Retired professor honours his past by paying it forward
Professor emeritus Graham Knight with student Travis McCallum, the most recent recipient of the Alice and Walter Day Scholarship, named in memory of Knight’s maternal grandparents.
Professor emeritus Graham Knight knows he’s standing on the shoulders of previous generations. In turn, he’s chosen to pay it forward to support future generations.
“They call the Baby Boomers the lucky generation,” says Knight. “We came of age at a time when there were lots of opportunities that have since started to close down.”
With that in mind, Knight established the Alice and Walter Day Scholarship in 2012.
Named in honour of the grandparents who helped to raise him, the scholarship is awarded to a McMaster student who demonstrates outstanding academic achievement in the Honours Labour Studies program.
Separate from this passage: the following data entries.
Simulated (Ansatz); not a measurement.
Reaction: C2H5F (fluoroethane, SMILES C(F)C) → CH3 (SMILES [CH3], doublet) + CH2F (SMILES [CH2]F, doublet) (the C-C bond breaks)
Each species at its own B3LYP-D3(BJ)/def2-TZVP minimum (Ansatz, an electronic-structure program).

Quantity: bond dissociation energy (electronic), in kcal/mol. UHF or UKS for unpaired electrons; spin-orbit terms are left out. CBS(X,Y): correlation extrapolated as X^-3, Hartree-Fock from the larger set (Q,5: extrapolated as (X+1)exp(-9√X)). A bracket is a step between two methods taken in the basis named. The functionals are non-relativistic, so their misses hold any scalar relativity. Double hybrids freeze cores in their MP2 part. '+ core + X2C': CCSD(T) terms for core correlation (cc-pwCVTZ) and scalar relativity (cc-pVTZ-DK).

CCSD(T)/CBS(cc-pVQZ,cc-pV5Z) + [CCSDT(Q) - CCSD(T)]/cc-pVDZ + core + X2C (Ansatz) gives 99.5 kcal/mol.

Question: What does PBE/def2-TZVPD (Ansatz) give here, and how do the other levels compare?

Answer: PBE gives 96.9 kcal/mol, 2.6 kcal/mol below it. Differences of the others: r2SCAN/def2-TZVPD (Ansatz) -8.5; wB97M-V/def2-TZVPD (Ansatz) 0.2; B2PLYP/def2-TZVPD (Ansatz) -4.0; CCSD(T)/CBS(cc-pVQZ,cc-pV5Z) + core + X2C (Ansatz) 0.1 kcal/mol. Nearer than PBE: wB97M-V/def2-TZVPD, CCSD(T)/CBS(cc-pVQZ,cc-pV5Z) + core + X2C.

“In a sense, I’m the result of the process of upward social mobility that occurred over the course of the 20th century,” says Knight, who was raised in a working-class family in England. His family scraped together enough money to send him to private school at the age of nine. That set him on his path, which took him to Canada for graduate studies and ultimately to his 35-year career at McMaster.
“My grandfather left school at 11, my mother at 14 – and I never left school,” he jokes. Although he retired in 2012, Knight is still working and still studying. In fact, he is currently enrolled in an undergraduate language course.
Knight has also included McMaster in his estate plans, which will establish an endowment so the scholarship can exist in perpetuity.
“And the actual scholarship amount can start to grow a bit, too,” adds Knight. “This is about helping students, and the goal is to make the award last forever.”
Travis McCallum is the most recent recipient of the Alice and Walter Day Scholarship. When he learned the story behind the award, “it really resonated with me,” he says. His grandparents also overcame significant challenges – including serving in the Second World War and living in refugee camps – and they also toiled in blue-collar jobs to forge a decent life for their families.
As well, McCallum credits his parents for the financial sacrifices they made to send him and his sister to private schools and then university.
“There is the distinct possibility that, for the first time in more than a century, the standard of living will actually decline from one generation to the next,” says McCallum, who graduated this year with his Honours BA in Labour Studies. “Will my children have the opportunities that I have?”
He is now beginning his master’s in international relations to research some of the economic and political factors that may answer that question.
McCallum is grateful for Knight’s scholarship, which has given him “both breathing room and the motivation to continue my research. It’s amazing.”